Henderson, a 53-year-old attorney and insurance salesman from Huntsville, has a personality that one might describe kindly as ebullient -- or, less kindly, as downright brash. A straight-talking man with a thick East Texas accent, Henderson isn't afraid to tell it like he sees it -- and as he sees it, Tony Garza wants nothing more than to use the Railroad Commission as a stepping stone to higher office. Henderson, who has pledged to serve his full six-year term if elected, has publicly implored Garza to do the same. "I don't think the learning curve for this job will allow you to be effective in the first few years, but maybe [Garza] thinks you can," Henderson says. "I don't think I'm as quick a study as he is."

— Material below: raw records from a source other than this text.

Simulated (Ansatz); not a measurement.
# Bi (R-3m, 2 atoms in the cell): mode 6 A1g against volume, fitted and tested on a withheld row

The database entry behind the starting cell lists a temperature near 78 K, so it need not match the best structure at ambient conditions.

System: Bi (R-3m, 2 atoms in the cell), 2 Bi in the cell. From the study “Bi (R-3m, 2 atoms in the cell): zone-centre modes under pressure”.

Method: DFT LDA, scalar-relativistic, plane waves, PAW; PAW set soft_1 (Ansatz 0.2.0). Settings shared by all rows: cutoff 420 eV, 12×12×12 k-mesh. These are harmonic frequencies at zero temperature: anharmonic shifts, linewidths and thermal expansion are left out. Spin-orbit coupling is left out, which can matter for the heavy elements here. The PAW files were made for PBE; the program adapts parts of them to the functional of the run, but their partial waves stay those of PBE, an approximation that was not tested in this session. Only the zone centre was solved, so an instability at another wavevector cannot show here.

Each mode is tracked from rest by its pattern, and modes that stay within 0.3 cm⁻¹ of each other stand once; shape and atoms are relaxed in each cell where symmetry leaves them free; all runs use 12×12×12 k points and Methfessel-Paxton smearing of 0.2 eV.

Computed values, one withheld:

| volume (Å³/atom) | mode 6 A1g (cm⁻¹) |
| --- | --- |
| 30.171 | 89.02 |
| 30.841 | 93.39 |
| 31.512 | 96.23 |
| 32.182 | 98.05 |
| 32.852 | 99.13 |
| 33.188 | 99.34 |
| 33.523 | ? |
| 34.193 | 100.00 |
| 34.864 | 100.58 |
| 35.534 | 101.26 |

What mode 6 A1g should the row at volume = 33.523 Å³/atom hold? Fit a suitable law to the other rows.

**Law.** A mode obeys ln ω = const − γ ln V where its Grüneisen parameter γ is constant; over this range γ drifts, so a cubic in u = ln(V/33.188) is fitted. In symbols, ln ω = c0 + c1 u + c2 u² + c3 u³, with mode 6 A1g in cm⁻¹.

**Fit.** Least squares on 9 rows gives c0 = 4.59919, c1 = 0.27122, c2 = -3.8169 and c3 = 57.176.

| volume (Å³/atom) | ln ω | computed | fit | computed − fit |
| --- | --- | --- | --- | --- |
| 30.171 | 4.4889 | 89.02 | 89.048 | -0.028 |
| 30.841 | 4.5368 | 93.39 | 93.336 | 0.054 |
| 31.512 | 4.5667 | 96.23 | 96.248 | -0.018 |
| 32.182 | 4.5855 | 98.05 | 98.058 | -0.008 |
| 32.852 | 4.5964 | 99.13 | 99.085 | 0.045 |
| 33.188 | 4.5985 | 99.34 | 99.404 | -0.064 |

But for many former railroad commissioners, mastery of the job has been secondary to accumulating capital -- political and monetary -- to be spent in the next campaign for office, often two or three years down the line. Of the 11 railroad commissioners elected in the past two decades, five have sought another office during the six-year term, including Williamson and GOP land commissioner candidate Carole Keeton Rylander. Garza, who was the first Republican judge in Cameron County as well as Texas' first Hispanic secretary of state, shrugs off the notion that, if elected, he will be quick to abandon his post. "Of course I enjoy public life and I would like to remain in public life after this office," he says, but "I'm going to be as active and aggressive as I can as railroad commissioner, and I'll have a sense of when I need to go. Whether that's six years or 12 years or whatever, I don't know."
He may have to start thinking about it soon. Assuming he is elected on Nov. 3, Garza, who led his opponent 38% to 26% in the most recent Texas Poll, will enter an office widely regarded as a launching pad for rising political stars. Already, he is an early pick to be the first Hispanic governor of Texas, although he laughs off such speculative suggestions. Both money and the support of an overwhelmingly popular governor are on Tony Garza's side, as is his status as a symbol of what many call the future of the Republican party -- young, conservative, and Hispanic (see related story).
Henderson, meanwhile, hopes the governor's coattails aren't as long as self-proclaimed "George Bush Republicans" claim. "The voters of Texas are smarter than the Republicans think they are. They look at individual candidates and where they stand on the issues -- they like Bush better than Mauro, but they don't adopt everything Bush stands for," Henderson says. If sharing the ticket with Bush were the only criterion voters looked for in picking candidates, he suggests, "let's just let Bush pick all the candidates and save all the money from these campaigns."
The problem, Henderson says, is a campaign finance system that allows money, along with name recognition and party affiliation, to determine the difference between an endorsement-winning candidate and an underfunded also-ran. Since the winner typically slides into a commission seat heavily greased by donations from the industry he or she will be regulating, the railroad commission is widely regarded as sitting in the pocket of the industry. Henderson, who unsuccessfully sought donations from oil and gas interests, says he is "somewhat in despair" over his low ranking in the polls. "One month before the election 40% of the people don't know who they're going to vote for. Why call this an election? Why not call it a charade?" he says. "It's not a résumé contest; it's a money contest."
Garza says he recognizes the conflict inherent in taking money from the companies he will, in a few short months, have to regulate if he is elected. "Admittedly, it's difficult. Admittedly, there's no easy answer," he says. But, he insists, the problem is more perception than reality. "I think [former RRC commissioner] John Sharp put it well when he said, 'You can't be bought if you're not for sale,'" Garza says. "I know my decisions can't be influenced."
Abolish RRC?In recent years, the question of influence has led candidates to suggest downsizing or eliminating the commission altogether; in 1996, all three challengers who sought to unseat incumbent Rylander ran on variations of such a platform. Although Henderson agrees that, ultimately, the public would best be served by merging the commission with the Public Utility Commission, the issue has not become prominent in this year's campaign, and the solvency of the Railroad Commission seems, for at least the next two years, assured. Garza, who left his appointed position as secretary of state to seek the railroad commission office, says that Texas has enough appointed positions already. "We all want ways to do it more effectively," he says. "I think people want smaller and more efficient government, but I don't think I'm prepared to say so small we can't fulfill our basic objectives: railroad safety and enforcement, environmental safety, and regulation of the industry."